Periodic Reporting for period 1 - ProDiME (Problem-based learning trajectories in discrete mathematics education)
Reporting period: 2022-09-01 to 2024-08-31
We proposed to confront these difficulties by developing a modelling tool in terms of problem-networks, combining our respective preliminary research on teaching strategies in the Hungarian Guided Discovery approach to mathematics education on one hand, and the modelling of problem-solving processes based on French theoretical frameworks on the other. The problem-networks modelling tool has two objectives: 1, serving for the analysis of problem-based teaching trajectories and of links between problems; and 2, supporting teachers’ planning work for developing problem-based teaching processes.
Discrete mathematics is a particularly relevant domain for the aforementioned questions. It is often considered as well adapted for developing problem solving skills, since problems of various difficulties can be posed without requiring complex preliminary theoretical knowledge from students. Recent research has also shown the various interests of teaching and learning discrete mathematics, including the potential role of the domain in the learning of mathematical abstraction and proof, and the various connections to other mathematical domains. Furthermore, the need for teaching discrete mathematics emerges recently on the behalf of computer science. Nevertheless, discrete mathematics is often marginal in curricula.

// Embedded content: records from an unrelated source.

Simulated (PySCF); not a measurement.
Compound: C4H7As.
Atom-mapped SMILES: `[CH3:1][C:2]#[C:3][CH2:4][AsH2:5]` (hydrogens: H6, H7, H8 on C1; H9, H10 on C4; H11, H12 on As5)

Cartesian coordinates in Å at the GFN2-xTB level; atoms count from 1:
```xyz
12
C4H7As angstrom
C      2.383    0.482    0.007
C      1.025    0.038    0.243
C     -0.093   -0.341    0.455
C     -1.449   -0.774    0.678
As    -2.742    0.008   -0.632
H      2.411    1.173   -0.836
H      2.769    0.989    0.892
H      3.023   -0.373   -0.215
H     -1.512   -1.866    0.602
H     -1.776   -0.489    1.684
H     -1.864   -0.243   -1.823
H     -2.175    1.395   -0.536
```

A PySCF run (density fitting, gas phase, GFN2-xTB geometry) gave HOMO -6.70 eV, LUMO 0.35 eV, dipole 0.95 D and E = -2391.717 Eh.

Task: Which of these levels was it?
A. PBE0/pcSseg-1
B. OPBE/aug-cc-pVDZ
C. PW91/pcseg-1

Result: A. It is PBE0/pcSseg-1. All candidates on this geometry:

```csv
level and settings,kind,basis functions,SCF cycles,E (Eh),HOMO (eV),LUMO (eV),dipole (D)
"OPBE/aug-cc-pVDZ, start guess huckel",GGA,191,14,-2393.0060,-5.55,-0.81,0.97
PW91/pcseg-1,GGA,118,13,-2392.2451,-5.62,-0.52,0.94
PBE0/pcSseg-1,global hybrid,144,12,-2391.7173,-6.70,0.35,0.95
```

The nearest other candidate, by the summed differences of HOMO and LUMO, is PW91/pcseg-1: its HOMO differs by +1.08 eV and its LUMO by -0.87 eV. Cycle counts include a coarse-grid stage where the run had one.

In the ProDiME project, we focused on the construction and analysis of problem-networks in discrete mathematics. Relying on our respective preliminary research on the didactics of discrete mathematics, and the analysis of Hungarian curricula which traditionally accords important place to discrete mathematics, we aimed to investigate the possible place of problem-based discrete mathematical activities in other curricula.
Although the understanding and the support of students’ learning processes remains an ultimate purpose of mathematics education research, the role of teachers in this process gains increasing attention in didactical research. Today it is clear that the implementation, dissemination of innovative teaching approaches is not possible in the form of a simple transmission process from researchers towards teachers: teachers have to be seen as crucial agents in innovation processes. This implies that collaboration between teachers and researchers plays an increasing role in mathematics education research as well as in teachers’ professional development and in the implementation of innovative projects. The ProDiME project implied collaboration with teachers for several purposes: furnishing a tool for teachers to support their work in planning their teaching processes; adapting specific problem-networks for the teachers’ own teaching contexts; analysing the teachers’ choices during the preparation and the implementation of their teaching trajectories and the impact of these choices on students’ work; developing innovative resources helping other teachers’ professional development.
We analysed examples of discrete mathematical problem networks from the Hungarian and the French context. These examples were then used in collaboration with teachers. Ten teachers were implied in different phases of the project: a team in Montpellier (France), a team in Paris (France), and two teachers from Hungary. Six French teachers carried out experimentations in eleven classrooms, covering lower and upper secondary schools and professional high schools in France.
We focused particularly on French high schools’ final year, as a new combinatorics chapter has been introduced in this year’s curriculum shortly before the beginning of the project. In collaboration with the participating French teachers, we adapted a problem series issued from the Hungarian context (from the work of a participating Hungarian teacher) for high school combinatorics. This work helped the participating teachers to implement the new chapter. A resource based on this work is under development and will be available for French teachers online.
Furthermore, we organised two workshops. The first was a meeting between mixed teacher-researcher teams (called IREM groups) from different French cities, each of them working in connection with problem solving in mathematics education but adopting different approaches. The meeting allowed the comparison of these various approaches. The second workshop implied researchers from Europe and the US working on the didactics of discrete mathematics and served as a first step towards the establishment of a research network on discrete mathematics education.
The collaboration with teachers and preliminary analysis of this work shows that an approach based on problem-networks can efficiently support teachers’ planning work. A more detailed analysis of the collected data will be necessary to better understand teachers’ professional development, difficulties and needs related to this approach.
Concerning discrete mathematics, we could especially point out the importance of the use of different representations in the development students’ enumeration strategies in combinatorics, the difficulties related to the control of these strategies, and more generally to proving activities in discrete mathematics. The problem-networks studied in the project offered rich opportunities to work on these aspects in class. At the same time, it become clear that beyond the problem-networks themselves, teachers might need further work and support to treat these aspects efficiently in class.
The adaptation of a combinatorial problem series from the Hungarian to the French context showed high potentialities but highlighted also some difficulties of the implementation of the teaching progression in a new context. Several solutions were elaborated by the participating teachers to overcome these difficulties.